Arte Povera. The Great Awakening
The 1960s saw the emergence of a new art movement in Italy; it included several artists who are now famous, such as Alighiero Boetti, Jannis Kounellis, Mario Merz, and Michelangelo Pistoletto. The hallmark of their art is the use of simple means and humble materials like soil, glass, tree branches, neon lighting, or wax. Their works contrast with, and articulate a critique of, an environment ever more dominated by technology and the production mechanisms of mass culture. In a form of stylistic anarchy, pictures, objects, installations, and performances seek to chart a way back to natural processes and laws. The poor, porous, or fluid nature of the compositional means is intended to open perception to “the basic flux of energy underlying all things” (Carolyn Christov-Bakargiev). Works result that emphasize the process and navigate the tensions between nature and culture, between anarchy and order. At the same time, these “visualized perceptual processes” interrogate the grand cultural heritage—of antiquity and the Renaissance—in a sensual and poetic manner.
The term “Arte Povera” first appears in September 1967, as the title of an exhibition held in Genoa that featured the works of artists from Rome, Turin, and Milan, among them Boetti, Fabro, Kounellis, Pascali, Paolini, and Prini; Pistoletto and Merz were not included. The name was coined by the art critic and curator of the Genoa show, Germano Celant. Calling this art movement an artists’ group in the strict sense, may quickly lead to misconceptions. However comparable their artistic strategies and their political and social commitments are, each of these artists is also highly individual; their formal means vary widely, and the differences between them grew even more pronounced in the course of the 1970s.

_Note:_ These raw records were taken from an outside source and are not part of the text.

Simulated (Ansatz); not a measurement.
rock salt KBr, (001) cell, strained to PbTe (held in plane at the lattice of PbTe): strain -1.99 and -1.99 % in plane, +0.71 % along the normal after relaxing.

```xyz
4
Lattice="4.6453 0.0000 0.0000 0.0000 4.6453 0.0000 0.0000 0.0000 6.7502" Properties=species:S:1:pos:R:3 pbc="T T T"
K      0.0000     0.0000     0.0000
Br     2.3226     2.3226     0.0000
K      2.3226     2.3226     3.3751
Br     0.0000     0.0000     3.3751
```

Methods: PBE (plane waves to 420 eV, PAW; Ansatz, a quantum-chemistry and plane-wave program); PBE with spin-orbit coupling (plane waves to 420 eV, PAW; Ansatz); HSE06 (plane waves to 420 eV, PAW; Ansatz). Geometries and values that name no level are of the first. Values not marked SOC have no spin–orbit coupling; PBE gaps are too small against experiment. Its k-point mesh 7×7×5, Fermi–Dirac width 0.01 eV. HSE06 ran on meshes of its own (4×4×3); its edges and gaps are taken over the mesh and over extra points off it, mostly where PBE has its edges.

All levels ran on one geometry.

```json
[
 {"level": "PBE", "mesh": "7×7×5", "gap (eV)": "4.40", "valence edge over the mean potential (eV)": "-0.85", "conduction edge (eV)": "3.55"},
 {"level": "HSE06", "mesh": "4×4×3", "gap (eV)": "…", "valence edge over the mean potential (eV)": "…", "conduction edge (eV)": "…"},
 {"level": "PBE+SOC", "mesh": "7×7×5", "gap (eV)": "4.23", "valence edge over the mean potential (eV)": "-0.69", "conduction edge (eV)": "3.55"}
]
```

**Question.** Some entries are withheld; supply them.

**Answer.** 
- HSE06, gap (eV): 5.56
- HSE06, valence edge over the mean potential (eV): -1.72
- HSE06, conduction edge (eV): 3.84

The Goetz Collection is one of the most comprehensive collections of this immensely innovative and influential movement in art. The grand special exhibition at the Kunstmuseum Basel, where around one hundred works are on display, illustrates Arte Povera’s great relevance also to today’s youngest artists. The show includes numerous key works Ingvild Goetz has collected over many years that have not been on public display in a long time. The Goetz Collection has also built an important archive of photographs and documents, which will be shown in an introductory section of the Basel exhibition in order to give visitors a sense of the wide-ranging influence this great artistic awakening has had. The show unfolds a panorama from the late 1960s to the early 1990s, with a focus on the crucial early years of Arte Povera.